The Notice to Appear must describe with reasonable
particularity the property, debt, or other obligation that
may be available to satisfy the judgment . . . .
§ 56.29(2), Fla. Stat. (2018) (emphasis added). This court has stated that
section 56.29(2) “is well-suited to fraudulent transfer cases . . . .” Longo,
236 So. 3d at 1120. However, in context, the Longo court was merely
noting that the description requirement of section 56.29(2) made more
sense in fraudulent transfer cases than in alter ego cases. Id. at 1120–21.

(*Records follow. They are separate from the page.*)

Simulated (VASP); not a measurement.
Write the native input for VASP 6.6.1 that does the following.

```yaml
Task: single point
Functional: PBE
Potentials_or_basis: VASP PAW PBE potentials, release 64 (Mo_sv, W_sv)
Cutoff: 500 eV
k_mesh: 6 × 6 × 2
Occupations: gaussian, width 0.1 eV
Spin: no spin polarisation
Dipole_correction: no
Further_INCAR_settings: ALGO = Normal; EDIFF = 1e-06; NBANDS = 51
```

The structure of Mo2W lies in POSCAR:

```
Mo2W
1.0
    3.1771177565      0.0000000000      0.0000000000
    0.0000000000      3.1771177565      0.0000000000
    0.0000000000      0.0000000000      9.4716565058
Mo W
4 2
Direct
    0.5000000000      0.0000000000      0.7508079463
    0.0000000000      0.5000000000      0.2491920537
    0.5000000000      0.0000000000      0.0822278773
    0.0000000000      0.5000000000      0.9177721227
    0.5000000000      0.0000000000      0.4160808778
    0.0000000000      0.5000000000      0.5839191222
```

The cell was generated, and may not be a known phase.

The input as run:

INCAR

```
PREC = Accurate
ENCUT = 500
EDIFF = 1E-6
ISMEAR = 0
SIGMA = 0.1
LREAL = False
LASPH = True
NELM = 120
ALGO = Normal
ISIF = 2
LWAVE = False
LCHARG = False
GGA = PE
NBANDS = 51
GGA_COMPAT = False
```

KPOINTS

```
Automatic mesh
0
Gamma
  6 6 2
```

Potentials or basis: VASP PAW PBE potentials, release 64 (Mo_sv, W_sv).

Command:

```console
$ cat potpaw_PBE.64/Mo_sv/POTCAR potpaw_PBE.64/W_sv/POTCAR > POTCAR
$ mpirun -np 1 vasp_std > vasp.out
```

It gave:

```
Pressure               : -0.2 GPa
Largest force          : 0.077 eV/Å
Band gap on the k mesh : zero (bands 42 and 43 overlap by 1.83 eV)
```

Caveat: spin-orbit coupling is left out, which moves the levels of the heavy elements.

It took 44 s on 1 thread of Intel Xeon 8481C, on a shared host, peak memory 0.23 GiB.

Section 56.29(3)(b) allows a court to void a judgment debtor’s
fraudulent transfer of personal property and direct the sheriff to take the
property to satisfy the execution:
(3)(b) When any gift, transfer, assignment or other conveyance
of personal property has been made or contrived by the
judgment debtor to delay, hinder, or defraud creditors, the
court shall order the gift, transfer, assignment or other
conveyance to be void and direct the sheriff to take the
property to satisfy the execution. This does not authorize
seizure of property exempted from levy and sale under
execution or property which has passed to a bona fide
6
purchaser for value and without notice. Any person aggrieved
by the levy or Notice to Appear may proceed under ss. 56.16-
56.20.
§ 56.29(3)(b), Fla. Stat. (2018) (emphasis added).
We agree with the analysis of a federal bankruptcy court that section
56.29(3)(b) does not provide for an award of money damages and that relief
is limited to avoiding transfers of personal property in situations where the
property may be seized to satisfy the execution:
Subsection (3)(b) provides a narrowly tailored substantive
claim based in fraudulent transfer, independent of Florida’s
primary fraudulent transfer statute contained in chapter 726.
Where a judgment debtor has transferred personal property
in an effort to delay, hinder, or defraud creditors, the court
may declare the transfer void and direct the sheriff to take the
property. Subsection (3)(b) does not provide any basis for
an award of money damages. The relief is limited to
avoiding transfers of personal property, making the
property available for satisfaction of the judgment.
Based on the text of the statute, the personal property must
be the same property that the judgment debtor
transferred and must be something identifiable that the
sheriff may seize.
In re British Am. Ins. Co. (BAICO), 607 B.R. 753, 757 (Bankr. S.D. Fla.
2019) (emphasis added) (footnote omitted).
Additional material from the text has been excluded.